The Virgin Marino
Un roman d'Yves Pétry
Voici la transcription d’une causerie faite en anglais devant un petit parterre d’éditeurs de différentes nationalités, le 14 juin 2017, à la résidence des traducteurs d’Anvers. Elle porte sur un roman inspiré d’un terrible fait divers, un meutre commis en Allemagne en 2001 par celui que l’on appelle en français « le maître boucher » ou encore « le cannibale de Rotenburg ». Cette histoire a par ailleurs inspiré un film (Confession d’un cannibale) et une pièce de théâtre (Démêler la nuit. Quatre traductions de l’affaire Armin Meiwes). Publié en 2010 aux éditions De Bezige Bij (et actuellement aux éditions Das Mag), De maagd Marino a remporté le plus prestigieux prix de l’aire linguistique néerlandophone. La traduction allemande (In Paradisum) a paru en 2016.
De Maagd Marino / The Virgin Marino / In Paradisum
Yves Petry (b. 1967) studied mathematics and philosophy. He published his first novel in 1999. Since then he wrote six other novels as well as essays, short stories and theatre texts.

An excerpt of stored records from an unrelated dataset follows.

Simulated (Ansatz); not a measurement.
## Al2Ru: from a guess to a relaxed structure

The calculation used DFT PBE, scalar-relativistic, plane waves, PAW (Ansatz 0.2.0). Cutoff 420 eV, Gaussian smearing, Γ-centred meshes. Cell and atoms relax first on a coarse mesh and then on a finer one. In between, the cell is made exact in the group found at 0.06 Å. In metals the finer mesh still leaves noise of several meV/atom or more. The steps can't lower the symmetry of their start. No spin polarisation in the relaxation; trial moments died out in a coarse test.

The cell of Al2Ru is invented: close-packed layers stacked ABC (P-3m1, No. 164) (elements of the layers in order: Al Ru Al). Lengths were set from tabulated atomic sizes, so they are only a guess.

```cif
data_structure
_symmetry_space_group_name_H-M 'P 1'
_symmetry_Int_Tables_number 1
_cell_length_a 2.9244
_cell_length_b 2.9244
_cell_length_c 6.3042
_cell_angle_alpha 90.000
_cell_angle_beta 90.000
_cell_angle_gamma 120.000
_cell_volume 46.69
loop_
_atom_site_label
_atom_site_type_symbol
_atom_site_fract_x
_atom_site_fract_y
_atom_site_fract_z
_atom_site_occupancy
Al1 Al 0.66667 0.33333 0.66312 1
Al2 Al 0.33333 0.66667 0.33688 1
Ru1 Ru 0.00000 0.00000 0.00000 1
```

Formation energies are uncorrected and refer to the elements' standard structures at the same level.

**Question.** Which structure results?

Summary of The Virgin Marino
The Virgin Marino was translated into German in 2016 (In Paradisum, publisherhouse Luftschacht, trans. Gregor Seferens). You may already know that The Virgin Marino was inspired by a notorious murder case in Germany in which a man was castrated, killed and partially eaten by his friend at his own request. Petry does not reconstruct the case in his novel. Instead, he seeks a possible explanation for what might possess someone to do such a thing.
The story starts with the description of the death of the 42 year-old Bruno Klaus at Marino’s place. Marino Mund, a 37 year-old computer specialist who lives in Brussels, gets sentenced for this murder. It is only further in the novel that the reader discovers what Marino did in the days following the crime (he buries the corpse, eats and savors Bruno’s buttocks, which gives him a stronger sensation than a sexual act, etc.). As an investigator interrogates him he quickly confesses everything.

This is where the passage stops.